Even after Wilder left TXU, he had a plan: He laid out a detailed bucket list in a farewell letter to employees cited by the Dallas Morning News. It included reading the bible cover-to-cover, learning to ballroom dance and renting a lake cabin to teach his younger son to water ski.

His reputation as a leader who stuck to the plan has earned him both admirers and critics over the years.

In 2006, his plan to build 11 coal-fired power plants across Texas drew intense opposition from environmentalists and local leaders, including the mayors of Houston and Dallas. Wilder not only refused to negotiate, he declined to even meet with critics, including then Dallas mayor Laura Miller, whose office overlooked Wilder’s, said Jim Marston, founding director of the Environmental Defense Fund’s Texas office.

Unraveled Merger

Miller described Wilder as the type of man who “just sits in a tower and thinks of ways to make money.” The two sides eventually reached a middle ground, with TXU settled on building just three plants as part of negotiations over its takeover.

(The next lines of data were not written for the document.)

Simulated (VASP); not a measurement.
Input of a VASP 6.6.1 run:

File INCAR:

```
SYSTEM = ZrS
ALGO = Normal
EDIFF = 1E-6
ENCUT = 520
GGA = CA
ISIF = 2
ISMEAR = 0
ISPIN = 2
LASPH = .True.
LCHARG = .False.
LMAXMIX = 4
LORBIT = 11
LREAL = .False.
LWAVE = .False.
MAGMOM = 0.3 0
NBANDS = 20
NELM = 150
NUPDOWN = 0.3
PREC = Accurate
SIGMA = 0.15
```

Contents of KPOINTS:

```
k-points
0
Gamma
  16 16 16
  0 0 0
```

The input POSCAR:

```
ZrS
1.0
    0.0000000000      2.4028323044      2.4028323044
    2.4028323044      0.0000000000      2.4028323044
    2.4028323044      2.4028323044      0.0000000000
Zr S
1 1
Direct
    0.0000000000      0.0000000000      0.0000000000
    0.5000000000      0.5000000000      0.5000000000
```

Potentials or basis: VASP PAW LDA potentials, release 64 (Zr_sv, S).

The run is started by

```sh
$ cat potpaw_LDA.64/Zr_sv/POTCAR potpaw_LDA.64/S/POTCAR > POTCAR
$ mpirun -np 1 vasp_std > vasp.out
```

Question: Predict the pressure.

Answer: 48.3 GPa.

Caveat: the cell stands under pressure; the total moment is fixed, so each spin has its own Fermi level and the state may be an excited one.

In 2001, Wilder’s aggressiveness landed him in the center of open warfare between Florida-based FPL Group Inc. and the New Orleans utility owner that it was proposing to buy. The head of FPL wanted then-Entergy Corp. Chief Financial Officer Wilder fired, according to Entergy’s CEO, after he pushed a plan to build more power plants in wholesale markets. The $16 billion takeover eventually unraveled.

Since joining Exco last year, Wilder has been quick to deploy strategies to slash the explorer’s costs. Its workforce is down almost 60 percent from the fourth quarter of 2014, and its 2016 capital plan has shrunk to $85 million, from $277 million a year ago. Exco’s shares have risen about 70 percent since he became executive chairman.

Next Step

Since the start of the year, the company’s 8.5 percent, senior unsecured bonds maturing in April 2022 have climbed 17.25 cents to most recently trade at 37.25 cents on the dollar on Aug 15, according to Trace, the bond-price reporting system of the Financial Industry Regulatory Authority.

In meeting the midnight deadline on its senior notes Tuesday, Exco may be readying for another step in Wilder’s plan. “Keep your eye out for a secured bond offering," said Spencer Cutter, an analyst with Bloomberg Intelligence.